Lobster Diver Survives After Being Caught ‘In A Whale’s Mouth’
A commercial lobster diver has survived after being caught in the mouth of a humpback whale off the coast of Cape Cod before he was spat out.
Michael Packard, 56, said he was about 45 feet (14 metres) deep in the waters off Provincetown when “all of a sudden I felt this huge bump, and everything went dark”.
He thought he had been attacked by a shark, common in area waters, but then realised he could not feel any teeth and he was not in any pain.
“Then I realised I’m in a whale’s mouth … and he’s trying to swallow me,” said Packard.

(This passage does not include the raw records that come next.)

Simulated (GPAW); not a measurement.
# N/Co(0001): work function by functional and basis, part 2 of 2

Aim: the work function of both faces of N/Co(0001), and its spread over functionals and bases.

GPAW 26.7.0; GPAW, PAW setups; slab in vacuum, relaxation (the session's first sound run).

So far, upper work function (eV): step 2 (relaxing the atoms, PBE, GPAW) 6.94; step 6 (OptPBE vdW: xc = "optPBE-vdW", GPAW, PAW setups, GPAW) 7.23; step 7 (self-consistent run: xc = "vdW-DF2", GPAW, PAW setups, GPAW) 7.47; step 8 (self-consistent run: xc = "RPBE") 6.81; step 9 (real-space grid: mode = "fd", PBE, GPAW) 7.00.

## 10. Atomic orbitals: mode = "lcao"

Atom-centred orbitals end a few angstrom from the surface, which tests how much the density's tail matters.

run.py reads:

“And I thought to myself this is it, I’m gonna die.”
Packard estimates he was in the whale’s mouth for about 30 seconds on Friday but continued to breathe because he still had his breathing apparatus in. Then the whale surfaced, shook its head, and spat him out.
He was rescued by his crewmate in the surface boat.
“I saw light, and he started throwing his head side-to-side and the next thing I knew I was outside [in the water],” Packard told the Cape Cod Times.
Jooke Robbins, director of humpback whale studies at the Center for Coastal Studies in Provincetown, Massachusetts, said she had no reason to doubt the account.
Robbins said she had never heard of an “accident” of this type, but “it may be that he was just in the wrong place at the wrong time”.
“I didn’t think it was a hoax because I knew the people involved … So I have every reason to believe that what they say is true,” she told AFP news agency.
“When they [whales] fish … they rush forward, open their mouth and engulf the fish and the water very quickly,” she said, adding they have large mouths, but throats so narrow they would not be able to swallow a human.
“It is important for people to be quite aware … And when they see a whale, keep a good distance. It’s really important to give whales their space,” Robbins added.